Hi interesting thoughts Mark,

The below refere to to (very) simplistic vm compiler I'm working on right
now.

The current overhead found in function call's, function setup and
function return means that it's hard to factor in the lowest level
of optimizations. I view the call overhead so large that function call's is
dispatched to gosub routines and not inlined. E.g. it is very close in
spirit
to a VM call. On the other hand the compiler can be improved and and some
point in the future function call's might be so fast (especially for
functions where
we can prove features) so that your ideas can be a real boon. I will try to
do my
best though to implement some of your ideas at a second rewrite of the
compiler.
but at the first step I care to make sure to inline for example + - ash
etc. so that
they are fast on fixnums, that the branching is done natively list
processing is
fast and a large enough set of translations of VM operations is ready so
that we
can translate most of the code in guile. This can increase the speed at the
first step
with a factor of maybe 3-5. We can then continue to work from there.
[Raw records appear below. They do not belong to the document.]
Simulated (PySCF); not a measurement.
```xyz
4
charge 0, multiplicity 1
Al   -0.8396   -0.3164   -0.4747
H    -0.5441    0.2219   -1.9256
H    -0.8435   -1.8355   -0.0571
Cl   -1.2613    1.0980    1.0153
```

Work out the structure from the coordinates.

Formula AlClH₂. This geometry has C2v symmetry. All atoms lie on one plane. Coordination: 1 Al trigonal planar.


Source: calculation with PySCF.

I would also like to say that the current rtl call overhead is less then
the old
stable-2.0 versions so plain rtl VM will be faster in this respect.

Also to note is that, by the nature of the new VM, a simple compilation
might yield
less of an advantage then the stable-2.0 VM. The reason is that it looks
like many
operations in the RTL VM does more things per operations - a boon for it's
speed
because those things  will mean that we don't gain as much on a native
compilation
of the RTL VM as of the stable-2.0 VM.

A though:
assert_nargs_ee
reserve_locals
assert_nargs_ee_locals
bind_rest
bind_kwargs

Could we not implement this logic in the call instructions?

/Stefan

On Fri, Aug 3, 2012 at 4:29 AM, Mark H Weaver <mhw@netris.org> wrote:

> Hi Andy, thanks for the update!  Exciting times for Guile :)
>
>
> On 08/02/2012 10:29 AM, Andy Wingo wrote:
>
>> Instead I'd rather just use Dybvig's suggestion: every call instruction
>> is preceded by an MV return address.  For e.g. (values (f)), calling `f'
>> would be:
>>
>>      ...
>>      goto CALL
>> MVRA:
>>      truncate-and-jump RA
>> CALL:
>>      call f
>> RA:
>>      return
>>
>> So the overhead of multiple values in the normal single-value case is
>> one jump per call.  When we do native compilation, this cost will be
>> negligible.  OTOH for MV returns, we return to a different address than
>> the one on the stack, which will cause a branch misprediction (google
>> "return stack buffers" for more info).
>>
>
> I wonder if it might be better to avoid this branch misprediction by
> always returning to the same address.  Upon return, a special register
> would contain N-1, where N is the number of return values.  The first few
> return values would also be stored in registers (hopefully at least two),
> and if necessary the remaining values would be stored elsewhere, perhaps on
> the stack or in a list or vector pointed to by another register.
>
> In the common case where a given call site expects a small constant number
> of return values, the compiler could emit a statically-predicted
> conditional branch to verify that N-1 is the expected value (usually zero),
> and then generate code that expects to find the return values in the
> appropriate registers.
>
> On some architectures, it might also make sense for the callee to set the
> processor's "zero?" condition code as if N-1 had been tested, to allow for
> a shorter check in the common single-value case.
>
> Of course, the calling convention can be chosen independently for each
> instruction set architecture / ABI.
>
> What do you think?
>
>     Mark
>
>
>